Book Review – Go Set a Watchman by Harper Lee

Go set a watchman coverGo Set a Watchman
Harper Lee
Hardcover: 288 pages
Publisher: Harper; 1 edition (July 14, 2015)
Language: English
ISBN-10: 0062409859
ISBN-13: 978-0062409850

BOOK BLURB: Maycomb, Alabama. Twenty-six-year-old Jean Louise Finch—”Scout”—returns home from New York City to visit her aging father, Atticus. Set against the backdrop of the civil rights tensions and political turmoil that were transforming the South, Jean Louise’s homecoming turns bittersweet when she learns disturbing truths about her close-knit family, the town, and the people dearest to her. Memories from her childhood flood back, and her values and assumptions are thrown into doubt. Featuring many of the iconic characters from To Kill a Mockingbird, Go Set a Watchman perfectly captures a young woman, and a world, in painful yet necessary transition out of the illusions of the past—a journey that can only be guided by one’s own conscience.

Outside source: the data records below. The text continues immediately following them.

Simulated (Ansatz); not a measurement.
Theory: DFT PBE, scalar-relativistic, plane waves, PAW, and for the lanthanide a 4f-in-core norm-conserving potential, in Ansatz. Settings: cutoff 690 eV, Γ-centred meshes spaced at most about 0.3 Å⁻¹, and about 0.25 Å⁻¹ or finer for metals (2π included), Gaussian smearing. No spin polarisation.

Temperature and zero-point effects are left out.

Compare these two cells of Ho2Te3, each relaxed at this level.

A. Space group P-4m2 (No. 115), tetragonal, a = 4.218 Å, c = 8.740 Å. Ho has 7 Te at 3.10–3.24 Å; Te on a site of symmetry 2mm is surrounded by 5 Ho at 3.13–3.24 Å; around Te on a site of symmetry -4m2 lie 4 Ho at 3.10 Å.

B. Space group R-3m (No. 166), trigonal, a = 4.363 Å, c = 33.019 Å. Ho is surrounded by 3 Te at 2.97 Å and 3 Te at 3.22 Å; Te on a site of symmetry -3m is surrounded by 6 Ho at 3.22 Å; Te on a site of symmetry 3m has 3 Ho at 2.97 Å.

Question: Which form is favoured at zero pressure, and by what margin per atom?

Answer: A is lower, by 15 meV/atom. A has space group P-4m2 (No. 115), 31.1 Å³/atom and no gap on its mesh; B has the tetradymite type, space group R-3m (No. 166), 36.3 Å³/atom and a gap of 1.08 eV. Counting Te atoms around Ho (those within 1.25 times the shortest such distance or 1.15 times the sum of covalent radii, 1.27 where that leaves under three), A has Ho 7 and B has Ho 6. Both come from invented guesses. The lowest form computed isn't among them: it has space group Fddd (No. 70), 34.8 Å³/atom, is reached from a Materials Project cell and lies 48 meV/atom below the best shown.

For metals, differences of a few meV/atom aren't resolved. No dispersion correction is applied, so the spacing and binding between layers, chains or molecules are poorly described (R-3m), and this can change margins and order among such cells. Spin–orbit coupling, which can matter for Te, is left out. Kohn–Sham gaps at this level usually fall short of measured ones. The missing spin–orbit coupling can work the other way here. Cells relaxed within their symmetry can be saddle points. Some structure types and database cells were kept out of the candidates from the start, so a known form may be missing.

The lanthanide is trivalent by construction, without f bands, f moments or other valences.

REVIEW: First I must say it has been ages since I read, To Kill a Mockingbird, so I can’t compare the writing in this book to that one like so many reviewers have, but I did find a bit of the same wit and wisdom that I remember from To Kill a Mockingbird. And Jean Louise, Scout, while grown up, has much of that same spirit we loved in her when she was a child.

Like so many southern writers of that era – the 1950s and 60s –  Harper Lee has a wonderful way with language, and the reader is immediately transported to one of those country homes where people talk in a soft easy drawl and tell stories on the veranda. The people in the story are typical deep-south folks with genteel manners and clearly defined expectations of the way people should comport themselves. And they have such a colorful way of telling a story.

However, what is really good about the writing is in sharp contrast to what isn’t so good. When I started reading, I was looking forward to following Scout as she comes to terms with her father, who is not the God she once thought him to be. That idolization of a father is common, and for some of us, when the idol falls off the pedestal it can be devastating. Some of that devastation came through in the story, but her coming to terms with it fell flat.

At one point she is referred to as color blind and when she confronts Atticus about his racism she says, “Why didn’t you tell me the difference between justice and justice and right and right? Why didn’t you?”

To which Atticus replies, “I didn’t think it necessary nor do I think it now.”

“Well it was necessary and you know it. God! And speaking of God why didn’t you make it very plain to me that God made the races and put the black folks in Africa with the intention of keeping them there so the missionaries could go tell them that Jesus loved them and meant for them to stay in Africa? That us bringing them over here was all a bad mistake, so they’re to blame. That Jesus loved all mankind but there are different kinds of men with separate fences around them. That Jesus meant that any man can go as far as he wants within that fence.”

What follows is Atticus calmly accepting her ranting, but saying little in response. That was a disappointment, as was Scout’s eventual acceptance of the status quo. While the book does a good job of raising one’s consciousness about issues of bigotry, it doesn’t challenge enough.

There were people of that era, even in the South, who were not Separatists and did not think that people of color were second-class citizens. Scout appeared to be one of those people at first, bringing a wider world view back to her small hometown, but she ended up not being as strong as she needed to be to have a compete character arc in the story.

Still, I wouldn’t dismiss the book as not worth a read. I believe it is for a glimpse of life after To Kill a Mockingbird and a visit with some of the characters we met back then.